During a 90-minute encounter in which Rudy Giuliani, the early front-runner, failed to shine amid signs that his campaign is losing ground to John McCain, the candidates left America in no doubt that the future of the Republican Party lies in embracing the legacy of Mr Reagan, while rejecting the perceived incompetence and runaway spending of the past six years.
Faced with a deeply unpopular war, a Democrat-controlled Congress, and a party struggling to define its ideological soul, the ten hopefuls rushed to embrace the man who rode to its rescue in the 1980s, invoking him no fewer than 19 times while not once uttering Mr Bush’s name.
Meeting at Mr Reagan’s presidential library overlooking Simi Valley, southern California, none of the three leading contenders Mr McCain, Mr Giuliani, the former New York Mayor, and Mitt Romney, the former Massachusetts governor made any big blunders. But Mr McCain and Mr Romney, who was slick, confident and funny, were far more impressive than Mr Giuliani. Indeed, Mr McCain now leads Mr Giuliani and Mr Romney in the key early primary states of Iowa, New Hampshire and South Carolina.
Mr Giuliani struggled particularly on the subject of abortion, a crucial issue for conservative voters, who hold the key to choosing the party’s presidential nominee.

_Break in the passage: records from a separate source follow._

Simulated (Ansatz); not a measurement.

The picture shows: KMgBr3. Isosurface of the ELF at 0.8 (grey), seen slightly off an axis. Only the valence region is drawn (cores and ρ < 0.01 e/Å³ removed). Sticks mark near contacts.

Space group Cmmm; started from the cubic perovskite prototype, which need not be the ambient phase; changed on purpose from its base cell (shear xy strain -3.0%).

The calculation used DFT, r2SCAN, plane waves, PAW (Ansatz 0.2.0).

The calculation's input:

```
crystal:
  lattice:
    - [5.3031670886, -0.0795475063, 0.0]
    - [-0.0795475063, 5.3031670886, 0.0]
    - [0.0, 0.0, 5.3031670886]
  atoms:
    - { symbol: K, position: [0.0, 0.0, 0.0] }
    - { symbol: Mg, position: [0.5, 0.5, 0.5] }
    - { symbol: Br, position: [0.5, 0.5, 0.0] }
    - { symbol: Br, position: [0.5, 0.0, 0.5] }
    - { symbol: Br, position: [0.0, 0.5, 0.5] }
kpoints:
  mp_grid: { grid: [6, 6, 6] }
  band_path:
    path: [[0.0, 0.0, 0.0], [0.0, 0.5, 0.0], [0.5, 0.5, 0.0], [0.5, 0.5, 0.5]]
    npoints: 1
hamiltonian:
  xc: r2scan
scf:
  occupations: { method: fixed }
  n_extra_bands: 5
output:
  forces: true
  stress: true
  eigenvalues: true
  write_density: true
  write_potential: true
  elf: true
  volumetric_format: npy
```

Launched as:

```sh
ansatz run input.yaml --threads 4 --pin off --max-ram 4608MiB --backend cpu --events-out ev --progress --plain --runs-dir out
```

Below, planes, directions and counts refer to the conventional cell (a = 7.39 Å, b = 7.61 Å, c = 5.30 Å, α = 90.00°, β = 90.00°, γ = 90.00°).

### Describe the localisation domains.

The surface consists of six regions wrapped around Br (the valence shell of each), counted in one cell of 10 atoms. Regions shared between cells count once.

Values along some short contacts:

Alone among the ten candidates, he appeared to waffle on the question of whether he would like to see a repeal of Roe v Wade, the landmark 1973 Supreme Court legalising of abortion. He was later forced to admit that he backed abortion rights.
All the leading Republicans opposed a troop withdrawal from Iraq and backed Mr Bush’s “surge” plan. But it was Mr McCain the candidate most strongly identified with the troop increase who was the most aggressive in defending the new strategy, and the most sharply critical of Mr Bush’s handling of the war.
“We must win in Iraq. If we withdraw, there will be chaos, there will be genocide and they will follow us home,” he said. He then lambasted the Bush Administration for its gross mismanagement of the war.
The candidates must execute an awkward political dance on Iraq. Although two thirds of Americans oppose the war, a large majority of Republican primary voters still support it and Mr Bush. But there is no argument who is their ideological hero. Standing before an audience that included his widow, Nancy Reagan, each candidate vied to paint himself as the heir to the 40th President, a clear demonstration of how many within the party believe that it has lost its way under Mr Bush.